B. Identification Procedure
The petitioner claims that the show-up procedure through which the robbery victims identified him was impermissibly suggestive. The admission of identification evidence violates the Due Process Clause of the Fourteenth Amendment if "under all the circumstances of [the] case there is 'a very substantial likelihood of irreparable misidentification.'" Manson v. Brathwaite, 432 U.S. 98, 116 (1977) (citation omitted); see Dunnigan v. Keane, 137 F.3d 117, 128 (2d Cir. 1998). Because there was not a substantial likelihood of irreparable misidentification here, this claim should be rejected.
The constitutional validity of identification testimony is analyzed according to a two-step process. First, the court must determine whether the procedure by which the initial identification has obtained was impermissibly suggestive, i.e., whether the suspect's guilt was suggested by the identification process. United States v. Wong, 40 F.3d 1347, 1359 (2d Cir. 1994); Bond v. Walker, 68 F. Supp.2d 287, 301-02 (S.D.N.Y. 1999), aff'd, 242 F.3d 364 (2d Cir. 2000). If it was, the admission of the evidence will nevertheless satisfy constitutional standards if the identification was independently reliable. Dunnigan, 137 F.3d at 128; Wong, 40 F.3d at 1359; see also Brathwaite, 432 U.S. at 114 ("reliability is the linchpin in determining the admissibility of identification testimony."). In order to make that determination, the court must examine factors including:
the opportunity of the witness to view the criminal at the time of the crime, the witness' degree of attention, the accuracy of the witness' prior description of the criminal, the level of certainty demonstrated by the witness at the confrontation, and the length of time between the crime and the confrontation.
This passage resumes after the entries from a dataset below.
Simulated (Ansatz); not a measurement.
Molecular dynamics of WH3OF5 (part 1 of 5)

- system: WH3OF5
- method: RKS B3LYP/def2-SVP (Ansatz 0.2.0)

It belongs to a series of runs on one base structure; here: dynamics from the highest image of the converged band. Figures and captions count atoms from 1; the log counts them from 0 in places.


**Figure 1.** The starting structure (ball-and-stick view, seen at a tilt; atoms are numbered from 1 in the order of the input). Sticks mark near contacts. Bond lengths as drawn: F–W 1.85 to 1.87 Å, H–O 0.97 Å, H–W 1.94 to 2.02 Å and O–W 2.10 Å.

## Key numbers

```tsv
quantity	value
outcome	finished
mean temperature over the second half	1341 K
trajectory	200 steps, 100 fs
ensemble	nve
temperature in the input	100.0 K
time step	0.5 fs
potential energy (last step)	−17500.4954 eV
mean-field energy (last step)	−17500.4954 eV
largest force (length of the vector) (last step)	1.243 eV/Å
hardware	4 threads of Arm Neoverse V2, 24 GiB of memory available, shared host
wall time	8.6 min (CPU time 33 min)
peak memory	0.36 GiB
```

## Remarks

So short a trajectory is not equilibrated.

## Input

Neil v. Biggers, 409 U.S. 188, 199-200 (1972); see Brathwaite, 432 U.S. at 114 (applying Biggers factors to both in-court and out-of-court identifications); see also Dunnigan, 137 F.3d at 128.
The show-up in the instant case was conducted immediately following the robbery in the lobby of the building where it had occurred, and the victims knew that these men had been stopped by police in the lobby. The men were handcuffed at the time of the show-up. (2002 Desai Aff. at ¶ 3(c); Pet. App. Br. at 8). Ms. Prieto's emotional outbursts upon recognizing the men were clearly heard by Mr. Aragones before his turn came to identify the perpetrators. (2002 Desai Aff. at ¶ 3(c); Pet. App. Br. at 7-8). None of these factors, however, made the show-up unduly suggestive.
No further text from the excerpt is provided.